As if there wasn't enough to debate, Adam Liptak from the New York Times reports that "for the first time in a generation, the question of whether the death penalty deters murders has captured the attention of scholars in law and economics, setting off an intense new debate about one of the central justifications for capital punishment" (November 18, 2007). More than a dozen studies were conducted in a number of jurisdictions, comparing the homicide rates over a period of time. On the surface it appears that when execution rates rise, homicide rates lower. This seems to make complete sense; people have the idea of execution as a punishment fresh in their minds and therefore are in greater fear of consequences. Lawyers and economists, however, seem to disagree on the issue, not necessarily that people respond to incentives, but on the analyzation of the research.
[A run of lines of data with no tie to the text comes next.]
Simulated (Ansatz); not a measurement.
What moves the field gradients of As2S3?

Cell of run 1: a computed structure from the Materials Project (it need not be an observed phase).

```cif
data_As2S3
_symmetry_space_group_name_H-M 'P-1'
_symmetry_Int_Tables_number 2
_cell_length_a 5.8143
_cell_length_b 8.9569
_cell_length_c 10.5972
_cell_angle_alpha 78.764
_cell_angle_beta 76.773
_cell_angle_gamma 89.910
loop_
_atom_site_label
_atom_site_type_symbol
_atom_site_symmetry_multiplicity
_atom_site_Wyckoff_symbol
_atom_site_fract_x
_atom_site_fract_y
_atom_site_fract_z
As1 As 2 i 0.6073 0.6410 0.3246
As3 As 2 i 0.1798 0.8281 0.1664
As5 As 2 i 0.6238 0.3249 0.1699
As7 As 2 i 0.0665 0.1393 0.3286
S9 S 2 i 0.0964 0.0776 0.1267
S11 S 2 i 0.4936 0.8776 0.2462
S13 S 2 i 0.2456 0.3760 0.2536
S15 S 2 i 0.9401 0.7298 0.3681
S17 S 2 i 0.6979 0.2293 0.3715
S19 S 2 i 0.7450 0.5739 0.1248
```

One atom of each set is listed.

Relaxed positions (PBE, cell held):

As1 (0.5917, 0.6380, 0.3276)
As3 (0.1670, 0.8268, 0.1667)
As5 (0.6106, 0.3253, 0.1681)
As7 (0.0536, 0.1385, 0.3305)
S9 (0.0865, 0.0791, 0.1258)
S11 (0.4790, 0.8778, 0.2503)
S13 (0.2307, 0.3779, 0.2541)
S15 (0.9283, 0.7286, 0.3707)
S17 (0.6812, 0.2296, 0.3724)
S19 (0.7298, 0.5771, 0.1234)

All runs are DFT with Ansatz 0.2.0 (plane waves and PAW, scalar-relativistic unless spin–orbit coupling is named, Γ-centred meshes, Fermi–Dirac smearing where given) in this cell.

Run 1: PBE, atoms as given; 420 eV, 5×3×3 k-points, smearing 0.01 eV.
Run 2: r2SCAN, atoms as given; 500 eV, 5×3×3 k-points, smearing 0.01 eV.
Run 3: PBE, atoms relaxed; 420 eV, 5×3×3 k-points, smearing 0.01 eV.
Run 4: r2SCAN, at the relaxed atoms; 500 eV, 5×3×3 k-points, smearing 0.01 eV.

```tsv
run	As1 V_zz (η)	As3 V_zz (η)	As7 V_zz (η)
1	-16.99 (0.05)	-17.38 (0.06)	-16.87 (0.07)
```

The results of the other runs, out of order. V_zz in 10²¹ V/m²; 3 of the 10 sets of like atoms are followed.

The economists' view is based on the logic of incentives. Liptak explains the economists' point of view as such: "To many economists, then, it follows inexorably that there will be fewer murders as the likelihood of execution rises." Because the numbers in the research do reveal that homicide rates dropped when execution rates rose, the economists' stand by their point. But the lawyers' point of view is that there are too many other factors that have not been equated into analyzing the research done in jurisdictions where capital punishment applies. These factors give the lawyers reason to not believe that capital punishment deters people from homicide.
Regardless of where a lawyer or economist stands on the issue of research, what is most surprising is the lack of reliance on personal values and morals in deciding whether or not the death penalty should be used. Instead of worrying about what they believe to be the best moral actions, the economists and lawyers researching and debating this issue are basing their stances on what the research is revealing. Joanna M. Shepherd, a professor at Emory with a doctorate in economics states, “I am definitely against the death penalty on lots of different grounds, but I do believe that people respond to incentives.”
The debate between all kinds of people--lawyers, economists, students, parents, everyone--should not be "what does the research show," but rather "what does my faith/soul/values tell me is right". While this does lead to a difference in opinion, the majority opinion will rule and people can choose to accept it or leave it. American laws cannot decide the right actions to take simply because of research; cutting off a man's hand because he stole would obviously make other afraid to steal, but America does not practice this kind of punishment because it was decided to be immoral. Of course, capital punishment deters people from murdering others, but that does not mean it is right.